And when the Reapers take the Citadel, they activate something. Not a Mass Relay, but it's firing superluminal masses of dark matter out of the galaxy. Telemetry data suggests that they're launching these pulsed masses at dark portions of the sky. Even at superluminal speeds, these masses won't encounter a galaxy for billions of years.

So the coalition comes in hard to retake the Citadel. The Reapers are outnumbered, but they might be outgunned as well. But not for long.

You see, locking down the Citadel really did strand the Reapers out in darkspace. It would take hundreds if not thousands of years for them to return, but they had a contingency plan in place. And that plan was Harbinger's fleet, stationed relatively close to the galaxy. If the sentinel, Sovereign should fail, Harbinger and his fleet would rush in and open the doors.

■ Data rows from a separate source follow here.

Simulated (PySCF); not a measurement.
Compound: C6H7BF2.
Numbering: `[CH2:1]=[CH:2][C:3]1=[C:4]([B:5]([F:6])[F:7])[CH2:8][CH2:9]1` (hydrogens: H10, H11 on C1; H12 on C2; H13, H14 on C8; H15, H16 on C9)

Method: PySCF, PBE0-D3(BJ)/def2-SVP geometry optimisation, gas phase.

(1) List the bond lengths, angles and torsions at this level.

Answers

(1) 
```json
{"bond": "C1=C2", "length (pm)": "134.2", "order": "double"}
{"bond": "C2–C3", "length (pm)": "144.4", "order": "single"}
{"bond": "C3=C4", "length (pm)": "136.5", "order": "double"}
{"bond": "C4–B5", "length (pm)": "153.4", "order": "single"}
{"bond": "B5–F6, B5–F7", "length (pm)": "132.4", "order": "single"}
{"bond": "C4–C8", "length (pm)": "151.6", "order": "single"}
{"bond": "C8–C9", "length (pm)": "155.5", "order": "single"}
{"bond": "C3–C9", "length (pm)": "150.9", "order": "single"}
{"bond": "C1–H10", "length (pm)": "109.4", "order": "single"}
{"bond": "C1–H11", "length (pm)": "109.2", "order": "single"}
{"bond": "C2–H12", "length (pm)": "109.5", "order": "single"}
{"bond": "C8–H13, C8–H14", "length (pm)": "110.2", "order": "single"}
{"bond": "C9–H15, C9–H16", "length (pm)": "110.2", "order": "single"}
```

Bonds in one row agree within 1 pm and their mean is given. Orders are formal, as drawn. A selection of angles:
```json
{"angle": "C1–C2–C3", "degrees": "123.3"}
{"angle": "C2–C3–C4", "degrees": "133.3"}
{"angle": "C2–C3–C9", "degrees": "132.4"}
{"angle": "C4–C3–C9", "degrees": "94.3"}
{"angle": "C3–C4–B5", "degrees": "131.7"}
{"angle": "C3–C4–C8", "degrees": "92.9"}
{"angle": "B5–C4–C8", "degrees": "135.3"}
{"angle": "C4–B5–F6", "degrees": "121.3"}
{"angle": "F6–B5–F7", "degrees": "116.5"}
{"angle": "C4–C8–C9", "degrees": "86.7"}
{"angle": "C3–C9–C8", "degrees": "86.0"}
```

And that there? That's the doors opening right now.

So the last level is a race through the Citadel to deliver the Crucible (A handheld device that will hack into the Citadel's control terminal and grant access) while Reapers pour through the Citadel's Mass Relay. And you aren't alone. Asari commandos and Salarian STG operatives are racing to other parts of the Citadel with their own Crucibles as mixed units of Turian infantry and Krogan Kakliosaur cavalry eliminate the Reaper ground forces and Geth artillery embeds itself on every flat surface available and pummels the Reaper small craft. It's ME2's suicide mission all over again, only instead of individual squad members, it's all the people you've united under a common banner.

I think there's got to be a boss battle, and Harbinger is the best candidate. He was underutilized in ME3 anyway. The fight should be to protect the Crucible as waves upon waves of Reaper troops descend upon your position. Harbinger is ASSUMING DIRECT CONTROL of whatever he can, and argues with you in between waves.

You are, of course, going to survive with the Crucible intact. That doesn't mean that the Reaper invasion will be successfully averted. In order to control the Mass Relay network, dozens of Crucibles have to be in place and functioning, and if your forces are weak (Killing the Rachni, Quarians, or Geth incurs a massive penalty) then they might be wiped out. Even if they are successful, they may be delayed long enough for the Reapers to tear the Citadel apart, or destroy the Widow Mass Relay, or anything else that might cripple galactic civilization. The targeting of the Mass Relay turned Mass Driver might be shody enough that the Citadel itself is all but obliterated in the crossfire.

There isn't necessarily a happy ending. But victory and unity can be achieved, and the result respects your choices.